Example: `autocorr(y,NumLags=10)` plots the sample ACF of `y` for lags `0` through `10`.

Data Types: `double`

Number of lags in a theoretical MA model of the input time series, specified as a nonnegative integer less than `NumLags`.

`autocorr` uses `NumMA` to estimate confidence bounds.

• For lags > `NumMA`, `autocorr` uses Bartlett’s approximation [1] to estimate the standard errors under the model assumption.

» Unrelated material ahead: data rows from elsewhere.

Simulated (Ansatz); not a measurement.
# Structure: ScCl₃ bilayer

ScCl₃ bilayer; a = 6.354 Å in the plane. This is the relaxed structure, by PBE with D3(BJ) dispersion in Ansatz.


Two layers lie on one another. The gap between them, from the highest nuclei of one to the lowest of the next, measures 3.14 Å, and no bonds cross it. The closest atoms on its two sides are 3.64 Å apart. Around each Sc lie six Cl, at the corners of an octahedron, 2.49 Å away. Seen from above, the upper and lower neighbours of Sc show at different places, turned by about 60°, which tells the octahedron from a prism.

• If `NumMA` = `0`, then `autocorr` assumes that the input time series is a Gaussian white noise process with a standard error of approximately $1/\sqrt{T},$ where T is the effective sample size of the input time series.

Example: `autocorr(y,NumMA=10)` specifies that `y` is an MA(`10`) process and plots confidence bounds for all lags greater than `10`.

Data Types: `double`

Number of standard errors in the confidence bounds, specified as a nonnegative scalar. For all lags greater than `NumMA`, the confidence bounds are 0 ±`NumSTD*`$\stackrel{^}{\sigma }$, where $\stackrel{^}{\sigma }$ is the estimated standard error of the sample autocorrelation.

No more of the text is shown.